On June 6 and 7, 2022, the Tanzania Teachers Union (CWT) and Friedrich Ebert Stiftung Tanzania held a meeting at the African Dreams Hotel in Dodoma as a continuation of the implementation of the project focusing on privatization in education in Tanzania. The conference brought together various education stakeholders, such as teachers, parents, civil society organizations, government departments, and journalists. It discussed various benefits of privatization of education in Tanzania, identified the various challenges facing the privatization of education and education in the country, and provided recommendations to the government and stakeholders for more improvement.
In more than 60 years since independence, Tanzania has witnessed many achievements in the education sector. This success has been fueled by the government's drive to ensure that the sector becomes one of the priority sectors. The stakeholders recognized the efforts made by the government in improving the education sector, including improving school infrastructures for both primary and secondary schools and allowing adolescent mothers to return to back to public schools, improving Education and Curriculum Policy by establishing a science and boarding schools in all 26 regions of mainland Tanzania which gives priority to girls in science subjects.
However, the education sector in Tanzania faces several challenges: lack of sufficient and inclusive school infrastructures, poor school administration and regulation in public and private schools, and violation of teachers’ rights, i.e. in some private schools where some teachers are paid less than required by the law.

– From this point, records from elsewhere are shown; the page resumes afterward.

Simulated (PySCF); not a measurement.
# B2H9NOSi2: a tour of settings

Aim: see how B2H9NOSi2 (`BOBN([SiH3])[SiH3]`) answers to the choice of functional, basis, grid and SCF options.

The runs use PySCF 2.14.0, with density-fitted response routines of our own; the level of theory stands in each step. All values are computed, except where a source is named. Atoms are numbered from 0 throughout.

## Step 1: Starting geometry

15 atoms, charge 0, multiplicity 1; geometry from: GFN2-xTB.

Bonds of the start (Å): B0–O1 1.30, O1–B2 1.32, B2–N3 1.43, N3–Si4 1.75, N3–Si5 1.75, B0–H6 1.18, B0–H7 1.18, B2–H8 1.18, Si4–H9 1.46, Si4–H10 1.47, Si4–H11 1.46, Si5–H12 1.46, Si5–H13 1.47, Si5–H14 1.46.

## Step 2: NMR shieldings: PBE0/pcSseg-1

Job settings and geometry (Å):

Stakeholders recommended improvement in the following aspects;
Stakeholders agreed that to achieve better education in Tanzania, the state’s role in providing quality, affordable and inclusive education plus effective sector regulation is paramount. Specifically, improving the quality of public-school education and accessibility reduces the education expenses burden on taxpayers, and more Tanzania pupils and students benefit, including those with special needs. It was evident during the meeting that improving education in Tanzania would be further enhanced by effective tax collection that can be used to improve social services like education. The government was argued to seal all the gaps that cause loss of public resources as reports have shown that the government have been losing millions of money through tax incentives provided to multinational companies, poor collection and management of revenues.